The death of George Floyd should have been prevented.
The blame is squarely on the Police.
I’m not blaming anyone other than the police officers for the death of George Floyd. Yet I am wondering if his life could have been saved by someone physically intervening, instead of watching, pleading, or filming, which is what people did. Filming can provide an important record, when made public after the fact, of a wrongful death, such as that of George Floyd in Minneapolis or of Ahmaud Arbery in Brunswick, Georgia. Filming may even discourage police brutality simply by the act of filming it. But at least in this instance, filming did not prevent a death. It only documented it. And no one took a risk to save a life.
Would I have risked police confrontation, arrest, and possibly a beatdown, to save George Floyd’s life? I don’t know. I’d like to think I would have. I’d like to think that if I had been there, I could have summoned up the courage to intervene, that I would have approached the police officer and asked him to take his foot off the handcuffed man’s neck, that I would have loudly insisted on it, and, if necessary, that I would have pushed the officer off of Floyd’s body, even knowing that I would be arrested for it and very possibly hurt in the process. But that’s all hypothetical, and I have no personal history of exhibiting such physical bravery. Of the people who were actually there, watching these tragic events unfold before their eyes, when there was an individual’s life that possibly needed saving, no one risked attack or arrest to save George Floyd.

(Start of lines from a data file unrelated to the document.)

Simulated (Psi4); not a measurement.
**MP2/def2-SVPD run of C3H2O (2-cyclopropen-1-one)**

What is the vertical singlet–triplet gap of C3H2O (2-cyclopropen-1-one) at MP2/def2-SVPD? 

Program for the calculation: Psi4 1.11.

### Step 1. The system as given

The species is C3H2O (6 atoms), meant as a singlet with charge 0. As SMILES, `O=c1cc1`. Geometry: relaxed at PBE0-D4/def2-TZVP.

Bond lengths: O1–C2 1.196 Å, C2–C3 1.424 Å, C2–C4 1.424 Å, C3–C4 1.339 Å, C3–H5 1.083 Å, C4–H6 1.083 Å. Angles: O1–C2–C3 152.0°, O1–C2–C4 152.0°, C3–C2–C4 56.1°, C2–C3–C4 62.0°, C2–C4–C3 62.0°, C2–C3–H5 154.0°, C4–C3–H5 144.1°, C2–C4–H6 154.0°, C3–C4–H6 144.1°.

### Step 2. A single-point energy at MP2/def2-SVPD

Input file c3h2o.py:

Why was there no physical intervention?
Why did no one intervene – physically intervene – to save the life of a man who repeatedly said he couldn’t breathe? In Minneapolis today, people are confronting the police, some of them violently, but there is no life to be saved right now by doing so. When it counted, no one stepped up and took a risk. And I wonder why. Is it inherently dangerous to confront armed police? Of course, it is! That might be all the explanation that is needed, and that’s perfectly understandable. Or perhaps what passes for bravery nowadays is simply “witnessing.” Maybe witnessing will save lives in the future, but it won’t save them right now. Could George Floyd’s life have been saved by someone’s bravery, by someone willing to intervene, even at a risk to his or her own safety? We don’t know. We will never know. And yet it’s worth pondering.